N’th Smart Number

Last Updated : 08 May, 2023

Given a number n, find n’th smart number (1<=n<=1000). Smart number is a number which has at least three distinct prime factors. We are given an upper limit on value of result as MAX For example 30 is 1st smart number because it has 2, 3, 5 as it’s distinct prime factors. 42 is 2nd smart number because it has 2, 3, 7 as it’s distinct prime factors. Examples:

Input : n = 1
Output: 30
// three distinct prime factors 2, 3, 5

Input : n = 50
Output: 273
// three distinct prime factors 3, 7, 13

Input : n = 1000
Output: 2664
// three distinct prime factors 2, 3, 37

The idea is based on Sieve of Eratosthenes. We use an array to use an array prime[] to keep track of prime numbers. We also use the same array to keep track of the count of prime factors seen so far. Whenever the count reaches 3, we add the number to result.

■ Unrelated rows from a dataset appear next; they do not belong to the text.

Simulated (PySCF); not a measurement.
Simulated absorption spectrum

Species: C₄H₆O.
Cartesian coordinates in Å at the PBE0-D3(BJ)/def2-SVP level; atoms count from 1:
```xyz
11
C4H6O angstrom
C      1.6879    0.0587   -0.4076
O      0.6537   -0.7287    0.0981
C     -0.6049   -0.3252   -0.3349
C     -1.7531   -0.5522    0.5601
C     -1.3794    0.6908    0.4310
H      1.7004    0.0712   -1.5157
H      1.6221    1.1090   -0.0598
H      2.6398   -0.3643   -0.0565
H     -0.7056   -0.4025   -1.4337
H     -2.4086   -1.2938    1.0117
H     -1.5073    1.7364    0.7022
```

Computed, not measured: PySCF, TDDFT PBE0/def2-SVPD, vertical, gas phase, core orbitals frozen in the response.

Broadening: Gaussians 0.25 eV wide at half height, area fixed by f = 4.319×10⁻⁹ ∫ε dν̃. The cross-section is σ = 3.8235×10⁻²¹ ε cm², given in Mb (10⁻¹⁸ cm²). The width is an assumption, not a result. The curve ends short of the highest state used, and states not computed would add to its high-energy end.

Take an array primes[] and initialize it with 0.
Now we know that first prime number is i = 2 so mark primes[2] = 1 i.e; primes[i] = 1 indicates that ‘i’ is prime number.
Now traverse the primes[] array and mark all multiples of ‘i’ by condition primes[j] -= 1 where ‘j’ is multiple of ‘i’, and check the condition primes[j]+3 = 0 because whenever primes[j] become -3 it indicates that previously it had been multiple of three distinct prime factors. If condition primes[j]+3=0 becomes true that means ‘j’ is a Smart Number so store it in a array result[].
Now sort array result[] and return result[n-1].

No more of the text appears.